Effects of the stimulus on tapping stability were determined by analyzing the mean and COV of participants’ movement frequency and amplitude. Averaged values per condition per participant were submitted to a repeated-measures ANOVA with two within-subject factors (3  × 3): Frequency ratio (1:1 vs. 1:2 vs. 1:3) and Accentuation pattern (Unaccented vs. Binary accented vs. Ternary accented).

Average asynchronies

General modulation of the tapping timing-position relative to the stimulus was quantified by computing the absolute mean time between the maximum flexion and extension of each tapping cycle and the nearest stimulus event. The distance between two auditory stimulus cycles differed across the three conditions (faster stimuli have a shorter time interval between two successive stimuli) and between participants (differing participant PFs lead to different stimulus frequencies), which could affect the asynchronies between the movement peak and nearest stimulus (i.e., the faster the frequency, the smaller the asynchrony). To compare these intrapersonal and interpersonal differences we normalized the data by the period of the auditory stimulus (i.e., 1/frequency).
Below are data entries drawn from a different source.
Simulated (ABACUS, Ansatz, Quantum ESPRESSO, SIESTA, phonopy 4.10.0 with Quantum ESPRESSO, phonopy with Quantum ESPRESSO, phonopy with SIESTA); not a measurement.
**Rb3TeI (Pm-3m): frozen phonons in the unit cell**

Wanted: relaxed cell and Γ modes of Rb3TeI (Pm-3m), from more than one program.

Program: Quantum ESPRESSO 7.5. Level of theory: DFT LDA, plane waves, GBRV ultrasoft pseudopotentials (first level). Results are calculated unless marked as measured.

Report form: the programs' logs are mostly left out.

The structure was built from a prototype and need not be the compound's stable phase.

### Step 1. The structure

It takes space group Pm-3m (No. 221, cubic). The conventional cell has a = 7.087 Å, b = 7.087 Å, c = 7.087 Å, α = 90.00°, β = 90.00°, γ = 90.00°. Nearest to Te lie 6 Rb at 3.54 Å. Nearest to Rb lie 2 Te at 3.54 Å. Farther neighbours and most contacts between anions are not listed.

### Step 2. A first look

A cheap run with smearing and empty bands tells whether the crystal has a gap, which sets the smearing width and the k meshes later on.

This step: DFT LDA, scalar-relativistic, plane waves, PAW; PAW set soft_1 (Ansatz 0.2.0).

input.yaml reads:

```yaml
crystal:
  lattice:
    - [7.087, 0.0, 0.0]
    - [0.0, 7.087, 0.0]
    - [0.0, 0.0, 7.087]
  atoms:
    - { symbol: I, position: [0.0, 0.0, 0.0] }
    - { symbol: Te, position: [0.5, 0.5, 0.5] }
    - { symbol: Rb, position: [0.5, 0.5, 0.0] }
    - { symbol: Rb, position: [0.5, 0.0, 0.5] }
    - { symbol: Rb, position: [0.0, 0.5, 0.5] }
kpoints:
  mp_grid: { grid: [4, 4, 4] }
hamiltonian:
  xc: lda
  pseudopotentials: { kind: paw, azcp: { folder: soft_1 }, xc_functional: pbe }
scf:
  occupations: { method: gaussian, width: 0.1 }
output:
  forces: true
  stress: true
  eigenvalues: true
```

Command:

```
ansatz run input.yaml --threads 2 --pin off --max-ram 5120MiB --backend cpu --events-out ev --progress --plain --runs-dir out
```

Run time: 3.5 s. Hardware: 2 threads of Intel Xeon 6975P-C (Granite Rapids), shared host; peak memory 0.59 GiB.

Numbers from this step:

To ensure that the observed synchronization periods were due to the presence of the stimulus and not to chance, asynchronies were also computed on the PF trials in which there was no auditory stimulus presented. The set of flexion and extension timing positions of the PF trials was compared three times: (1) to the timing positions of the (artificially superimposed) 1:1 frequency ratio stimulus; (2) to the timing positions of the (artificially superimposed) 1:2 frequency ratio stimulus, and (3) to the timing positions of the (artificially superimposed) 1:3 frequency ratio stimulus. This procedure allowed the assessment of the degree of synchrony that could occur per chance, and controlled for effects related to differences in intrinsic movement variability between participants.

Mean absolute asynchronies and their COV were submitted to a 2-way (3 × 4) repeated-measures ANOVA with Frequency ratio (1:1 vs. 1:2 vs. 1:3) and Type of stimulus (No stimulus vs. Unaccented vs. Binary accented vs. Ternary accented) as within-subject factors. As the absolute asynchronies’ analyses do not take into account the position of the accents but only the timing position of every auditory cycle (which is the same in each of the No stimulus, Unaccented vs. Binary accented vs. Ternary accented), we combined the Presence of the stimulus and the kind of Accentuation into the Type of stimulus factor.

Accent-related analyses

The effect of attraction of the accents was estimated by quantifying the degree to which finger flexion and extension peaks occurred closer to accented stimuli compared to unaccented stimuli. For each flexion and extension peak we identified the position of the previous and following beat in the auditory stimulus temporal structure. We selected the closest of the two and extracted whether it was accented or unaccented. We then computed the number of peaks close to an accent divided by the total number of peaks per trial. We also distinguished flexion vs. extension peaks by estimating the percentage of flexions among the peaks close to accents. The percentages of peaks closer to the accent, and flexions closer to the accents were averaged for each condition.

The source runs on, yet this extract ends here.